The murmur of conversation, a radio playing in someone’s cubicle, street traffic, perhaps a plane going by. We are often oblivious to the sounds around us. However, noise level can have a serious effect on us. The Acoustical Society of America (ASA), headquartered in Melville, NY, is devoted to serving the public and promoting a quality environment. Part of the College Park, MD-based American Institute of Physics, the ASA worked in association with the American National Standards Institute (ANSI), Washington, D.C., to create the first standard to control sound levels in classrooms.
The ASA was founded in 1929 and works in varied specialties, including acoustical oceanography, speech communications, and animal bioacoustics. Its mission is “to increase and diffuse the knowledge of acoustics and promote its practical applications.” The organization responds to internal and external requests to develop standards. Its accredited standards committee on noise has recently developed ANSI Standard S12.60-200X for acoustical levels in classrooms.

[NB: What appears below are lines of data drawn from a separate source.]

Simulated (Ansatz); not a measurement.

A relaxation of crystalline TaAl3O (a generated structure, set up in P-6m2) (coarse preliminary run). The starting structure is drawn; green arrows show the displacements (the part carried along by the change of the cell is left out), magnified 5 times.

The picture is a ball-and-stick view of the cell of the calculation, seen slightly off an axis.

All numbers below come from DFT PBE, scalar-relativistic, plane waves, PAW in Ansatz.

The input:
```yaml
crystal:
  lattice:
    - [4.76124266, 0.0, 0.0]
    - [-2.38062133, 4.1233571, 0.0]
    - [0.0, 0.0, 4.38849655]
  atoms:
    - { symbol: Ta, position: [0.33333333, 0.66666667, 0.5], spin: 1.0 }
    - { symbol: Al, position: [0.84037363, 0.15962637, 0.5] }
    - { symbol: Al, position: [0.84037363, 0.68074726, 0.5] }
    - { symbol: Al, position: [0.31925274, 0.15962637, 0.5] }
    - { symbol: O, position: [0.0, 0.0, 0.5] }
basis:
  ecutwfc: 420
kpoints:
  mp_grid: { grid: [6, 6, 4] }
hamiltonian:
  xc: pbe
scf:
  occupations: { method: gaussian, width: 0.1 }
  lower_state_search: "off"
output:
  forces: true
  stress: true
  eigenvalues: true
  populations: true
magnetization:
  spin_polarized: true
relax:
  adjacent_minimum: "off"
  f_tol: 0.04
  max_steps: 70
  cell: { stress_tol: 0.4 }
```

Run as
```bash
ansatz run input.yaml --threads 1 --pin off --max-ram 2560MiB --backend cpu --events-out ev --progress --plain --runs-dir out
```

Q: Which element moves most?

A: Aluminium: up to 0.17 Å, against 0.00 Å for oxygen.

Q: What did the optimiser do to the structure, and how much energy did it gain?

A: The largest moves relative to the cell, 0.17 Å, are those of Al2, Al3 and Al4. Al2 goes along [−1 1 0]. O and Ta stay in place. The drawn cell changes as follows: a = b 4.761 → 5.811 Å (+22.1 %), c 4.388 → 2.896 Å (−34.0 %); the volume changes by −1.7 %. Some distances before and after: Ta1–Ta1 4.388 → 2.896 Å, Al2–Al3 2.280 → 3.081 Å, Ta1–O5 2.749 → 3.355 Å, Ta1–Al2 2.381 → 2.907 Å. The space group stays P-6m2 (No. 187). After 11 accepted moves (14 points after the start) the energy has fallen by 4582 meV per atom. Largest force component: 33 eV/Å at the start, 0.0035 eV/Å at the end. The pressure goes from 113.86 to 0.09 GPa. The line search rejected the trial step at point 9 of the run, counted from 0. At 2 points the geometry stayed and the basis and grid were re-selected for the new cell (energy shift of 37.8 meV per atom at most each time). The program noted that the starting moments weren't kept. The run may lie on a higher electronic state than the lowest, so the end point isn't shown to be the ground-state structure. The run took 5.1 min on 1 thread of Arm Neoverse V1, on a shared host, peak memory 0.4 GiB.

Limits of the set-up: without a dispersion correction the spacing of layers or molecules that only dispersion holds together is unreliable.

“Some individual members had felt there was a problem with acoustics in classrooms, and they came back time and time again to persuade us to look at this,” says David Lubman, co-chair, ANSI S12 Working Group, Westminster, CA. The committee sets up a working group – a task force, does research, and then drafts the standard. Once the organization came to understand there was a problem in classrooms, that group moved quickly to uncover what makes some schools so noisy.
The newly formed committee branched across members from existing committees, including the noise, architectural acoustics, and speech committees. The standards committee held a workshop to address the issue and delivered papers to the ASA to assess acoustics in schools. “After a few of those meetings and the equivalent of focus groups, we decided that the problem wasn’t a technological problem. It was a matter of implementing what was already known,” says Lubman. The committee recognized the need for a national standard in 1994.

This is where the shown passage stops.